336/377: Gergei
INSPIRATION
It is cold a morning, nine degrees. As the year draws to a close, and my arrival is approaching, autumn has arrived, the second as I travel, and winter is pressing. The hot summer, which only ended in October, is already a memory.
A nice descent takes me from Isili to the entrance of the Is Perdas estates, a farmhouse just outside Gergei. The steep entrance climb is rewarded by the enchantment of the place.
Here I am welcomed by the owner Claudio who proudly shows me the structure and all the work that has been done here with his brother Simone. The farmhouse overlooks Gergei and the Sarcidano and is close to the Giara di Serri. It is from here that the legend has it that “is perdas” came, the large stones left by the Nuragic people as evidence of their existence.
And it is in this land known as “Fund’e Caronas” that three thousand years later the two brothers Claudio and Simone as children, climbing the ridge, rolled stones towards the valley floor. One of these in particular stopped in the land where the family stable was located.
Once grown up and away from Sardinia, the brothers decide to carry out a project to tell the culture and traditions of this territory. This is how this place was born stone after stone in 2015, in an authentic context and where you can live regenerating experiences.
Claudio proudly shows me the pile of stones that is the symbol and logo of the farmhouse, and, before a succulent lunch in the beautiful main room of the structure, he tells me about his project which, unlike many other expressions of praise of the Nuragic culture that I consider in bad taste, intrigues me a lot.

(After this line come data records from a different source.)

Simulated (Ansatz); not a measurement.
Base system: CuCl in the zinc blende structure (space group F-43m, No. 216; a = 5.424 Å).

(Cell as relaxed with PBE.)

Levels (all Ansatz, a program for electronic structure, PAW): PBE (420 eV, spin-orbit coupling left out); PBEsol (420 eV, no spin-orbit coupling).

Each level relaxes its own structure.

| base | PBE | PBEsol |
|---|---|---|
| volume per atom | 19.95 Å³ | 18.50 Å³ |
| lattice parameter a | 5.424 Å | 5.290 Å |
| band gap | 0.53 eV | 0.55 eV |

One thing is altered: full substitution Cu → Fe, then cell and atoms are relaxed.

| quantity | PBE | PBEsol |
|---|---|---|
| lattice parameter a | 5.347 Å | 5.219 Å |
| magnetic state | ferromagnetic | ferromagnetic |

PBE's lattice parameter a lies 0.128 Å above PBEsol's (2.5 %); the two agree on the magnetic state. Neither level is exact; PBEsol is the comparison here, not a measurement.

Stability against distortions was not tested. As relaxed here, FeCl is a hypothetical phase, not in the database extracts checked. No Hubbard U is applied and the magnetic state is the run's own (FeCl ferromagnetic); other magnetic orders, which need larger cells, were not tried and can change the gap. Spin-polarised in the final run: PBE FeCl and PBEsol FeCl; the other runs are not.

Claudio would like to build a nuraghe. Not a scale model or an approximation. He shows me some technical drawings, made by an architectural firm. The nuraghe would be built with the original dimensions, techniques and materials. Claudio is sure that sooner or later, with the support of the municipal administration, he will succeed in this aim.
After lunch, Claudio takes me to visit a beautiful production reality in the area, the Cantine Olianas (Olianas Cellars). The owner Rossella welcomes us and guides us not only through the environments where the production of wine takes place, unique because with fermentation in amphorae rather than in barrels, but also through part of the vines, where the cultivation is biodynamic, a more balanced organic agriculture with the terrestrial ecosystem, with natural fertilisers and influenced by the lunar cycles.
At the end of the tour, a nice glass of white awaits us. We drink on the terrace of the estate, from where I can admire the surrounding area, the vineyards and part of the village.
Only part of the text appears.